Mean Value Theorem related problem Let $f(x)\leq g(x)$ for all $x \in I$, where $I$ is an interval $\subseteq$ R. Also, let $f(c) = g(c)$ for some $c \in I$ but not an endpoint.
Prove that $f'(c) = g'(c)$ (assume differentiablity)
I have tried the Mean Value Theorem, let I = [a,b]. So for $f'(c) = g'(c)$ I will need to prove that $f(a) - f(b) = g(a) - g(b)$, but I am stuck at this. I have also tried the definition of derivative but I am still unable to go ahead.
Please give me some hints on this. Thank you!
 A: If we take the function $h(x) = g(x) - f(x)$
we see that $h(x) \ge 0 = h(c)$ for all $x \in I$
So $c$ is a point of local minimum for $h$ is in the interval $I$.
Since $c$ is internal point to $I$, and $h$ is differentiable at $c$
(and that's so because both $f$ and $g$ are differentiable at $c$),
it follows that $h'(c) = 0$ (there is a very basic theorem stating this).
Fermat's theorem (stationary points)
This theorem is more basic than the mean value theorem (MVT),
meaning it's usually proven before the MVT is proven (in real analysis courses).
So now we have $0 = h'(c) = f'(c) - g'(c)$
So it follows that $f'(c) = g'(c)$
So all in all, your problem is just a simple exercise of this theorem.
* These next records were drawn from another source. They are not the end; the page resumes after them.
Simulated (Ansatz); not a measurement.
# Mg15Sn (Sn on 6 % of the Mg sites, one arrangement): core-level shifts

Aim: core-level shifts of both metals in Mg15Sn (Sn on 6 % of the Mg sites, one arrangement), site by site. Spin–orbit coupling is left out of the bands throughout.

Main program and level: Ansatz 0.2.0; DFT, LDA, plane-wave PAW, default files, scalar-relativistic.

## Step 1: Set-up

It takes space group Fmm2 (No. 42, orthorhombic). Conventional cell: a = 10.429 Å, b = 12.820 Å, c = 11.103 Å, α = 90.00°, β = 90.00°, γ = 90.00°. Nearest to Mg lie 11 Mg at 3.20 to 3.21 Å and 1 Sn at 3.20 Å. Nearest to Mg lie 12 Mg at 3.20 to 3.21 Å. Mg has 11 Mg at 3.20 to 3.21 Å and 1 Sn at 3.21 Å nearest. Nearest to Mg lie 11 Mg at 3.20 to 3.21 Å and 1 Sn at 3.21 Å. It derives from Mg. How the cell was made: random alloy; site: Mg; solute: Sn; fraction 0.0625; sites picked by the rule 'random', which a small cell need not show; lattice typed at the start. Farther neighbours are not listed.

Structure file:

I don't think the problem is MVT related.
If you're interested in a proof, it's very simple
Proof of Fermat's theorem
A: Here's another view, though @peter.petrov's excellent answer is better IMO and points towards a very useful generalization.
Let's look at the ratio $\frac{f(x) - f(c)}{x-c}$ for points near $c$.
By hypothesis for all $x$ in the interval
$$f(x) - f(c) \leq g(x) - f(c) = g(x) - g(c)$$
for $x > c$ then, we have
$$\frac{f(x) - f(c)}{x-c} \leq \frac{g(x) - g(c)}{x-c}$$
$$\lim_{x \to c+} \frac{f(x) - f(c)}{x-c}\leq \lim_{x \to c+} \frac{g(x) - g(c)}{x-c}$$
or
$$f'(c) \leq g'(c)$$
However, for $x$ approaching $c$ from the left, the denominator $(x-c)$ is negative, so the inequality will be flipped, leaving us with
$$f'(c) \geq g'(c)$$
Taking these two statements together we have
$$f'(c) \leq g'(c) \leq f'(c)$$
Therefore, $f'(c) = g'(c)$.